As the fall semester comes to a close, half of the senior drama majors present the culmination of their studies with a full one-act studio production of their choosing. However, the art of attending performances of theatrical works can lose its significance if the audience does not give due respect for the multitude of hours that the director and his or her creative team, cast and crew have put into the production. Here are just a few suggestions of proper theater etiquette to keep in mind while in the Margaret Jonsson Theater.
Firstly, reserve your tickets only for the night you will be attending, and then attend that night. If someone reserves multiple seats for a night they are not attending, and the show “sells out,” people who later attempt to reserve tickets will see that the show isn’t available, feel discouraged by the idea of the waitlist, and won’t bother to arrive. The department doesn’t want to lose any patrons, so help keep that no-show rate down and be specific when choosing your tickets.

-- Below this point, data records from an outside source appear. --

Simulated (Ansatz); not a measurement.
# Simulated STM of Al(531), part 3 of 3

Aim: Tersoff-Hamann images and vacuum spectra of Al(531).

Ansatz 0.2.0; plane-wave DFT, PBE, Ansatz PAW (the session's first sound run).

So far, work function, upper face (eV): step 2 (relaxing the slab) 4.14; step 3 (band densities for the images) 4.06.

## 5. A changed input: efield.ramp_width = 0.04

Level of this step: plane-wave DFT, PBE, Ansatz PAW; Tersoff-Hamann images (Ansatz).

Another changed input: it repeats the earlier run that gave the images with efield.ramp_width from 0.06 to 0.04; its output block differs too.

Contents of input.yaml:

Secondly, arrive on time. Seating will open half an hour before the first show, which will begin promptly at 8 p.m., and holding the house open past that time because someone decides to show up at 8:01 p.m. causes a setback for the entire cast and crew. Late seating can be difficult as the theater fills up, but management will do everything in its power to find you a spot that does not violate any fire codes. Everyone wants to be doing their best work during the performance, and beginning on time is a great boost to morale.
Thirdly, don’t bring food or drinks into the theater. The exception goes for mints, lozenges and candies, which you can unwrap and eat before the show starts, but there have been sightings of food items such as McDonalds in the seats, and that is heavily discouraged. Eating during the show distracts actors and theatergoers alike, and the smell of such foods in such a small area as the MJT is highly problematic.
Speaking of distractions, do not talk during the performances. While there may be shocking or inspiring events occuring, the auditorium is small, and your conversation will carry. Management, actors and other theatergoers can and will hear you, and anything you may have to say at that moment can wait. Let the actors do their jobs, and discuss the work after the performance is over.
Please do not step on the stage when finding your seat. Everyone who has ever been in the MJT will acknowledge that it is a pretty cramped area, but everything placed on that stage, including what may seem like bare floor, is perfectly positioned for a reason. Stepping on the stage punctures the barrier between performance space and walkway and insults the work that the designer has put so much effort into creating.
Finally, please stay for all three shows. Seating for senior studios can be a hot commodity, and leaving after seeing only one or two performances is a blow to the work of the directors and their teams that you do not witness. Each show is the culmination of someone’s four years of dedicated work; that alone should be worth the extra thirty minutes or less of your time. Besides, if someone is turned away at the door due to lack of seating at the opening, but could have had the seat of someone who only watched one performance, that is a two-fold strike against the shows as well.
When all is said and done, however, the drama department hopes that you attend each performance of this semester’s studios with an open and inquisitive mind. These shows are not put together by chance, and every person in the program that you walk away with has poured an untold amount of effort into making each performance possible. If you recognize anyone in the cast on campus, go talk to them about the shows. Drama invites discussion, and each studio this semester aims to open conversation about the material in the play in one way or another. If anything sparks your interest, find a drama major and ask them about their show; I can guarantee you will leave that conversation glad that you instigated it.